She was the youngest rider in the group. Most were a decade older than her. She and 40 other cyclists were doing 85 miles a day. They became their own clan, slept in tents in random fields and spent the day cycling and ate lots of peanut butter and jelly sandwiches.
A few years later she was planning to do the Race Across America, a bicycle race from Oceanside, CA, to Anapolis, MD. She was planning to enter the team competition and try to set the world record for a 2 person team. She crashed her bike on her final training ride a few days before the race. She thougth it was a pulled muscle, but she had fractured her pelvis. The doctors told her she wouldn’t be able to walk for 4 months.

She and her friend didn’t want to give up on doing it together and started looking for alternatives and got a hand bike. Katie says it was really frustrating because you’re working twice as hard to go half as fast. She was still excited to do it, but it was definitely hard not being able to do what she had spent 8 months training her body to do.

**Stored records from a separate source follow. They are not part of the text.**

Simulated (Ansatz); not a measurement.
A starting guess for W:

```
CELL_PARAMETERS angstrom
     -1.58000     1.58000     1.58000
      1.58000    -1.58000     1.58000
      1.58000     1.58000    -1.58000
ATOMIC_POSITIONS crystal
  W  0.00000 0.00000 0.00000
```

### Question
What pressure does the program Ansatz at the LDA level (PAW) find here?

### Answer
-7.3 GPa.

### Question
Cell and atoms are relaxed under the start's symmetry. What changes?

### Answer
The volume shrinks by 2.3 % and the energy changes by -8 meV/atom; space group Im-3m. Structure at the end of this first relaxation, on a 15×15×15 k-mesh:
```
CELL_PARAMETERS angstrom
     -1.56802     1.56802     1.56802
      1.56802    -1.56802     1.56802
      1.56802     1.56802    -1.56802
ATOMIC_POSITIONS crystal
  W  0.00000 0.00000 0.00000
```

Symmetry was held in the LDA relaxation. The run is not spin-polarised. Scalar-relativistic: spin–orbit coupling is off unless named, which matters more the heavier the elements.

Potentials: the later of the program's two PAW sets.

Katie was in Australia for a semester as an exchange student, and she started talking about endurance challenges with her friends. She heard about a woman who rowed across the Atlantic with her 55-year-old mother. She thought that rowing across the Atlantic sounded like the ultimate challenge. The planning took two years. And when she said goodbye to her parents, they all had tears in their eyes because they didn’t know how the adventure would end or if this might be the last time they’d see each other. Katie said that she felt that if she didn’t row across the Atlantic she would spend the rest of her life regretting her missed opportunity.
She will probably go back to run a few Ironman’s and triathlons again. She also wants to run a race again in Ohio which is her home state.
Her adventures also serve as a way for her to raise funds for an organization called H2O for Life. This organization works to bring water and sanitation to areas of the world that don’t have access to good water. They have projects all over the world: South Africa and Central America. They even have projects in the Navajo Nation here in the United States as well as Kentucky and West Virginia. There is a link to Katie’s donation page at the bottom of this page.

Bridge Questions:
Her must-have fuel: some watermelon or banana.
The weirdest thing she’s seen while running: Once at a race she was having hallucinations, and then she saw her uncle who lived in Ohio and thought it was another hallucination and he had actually traveled to see her.
His philosophy of life: You must have the courage to try things, and even if you fail you are closer to success.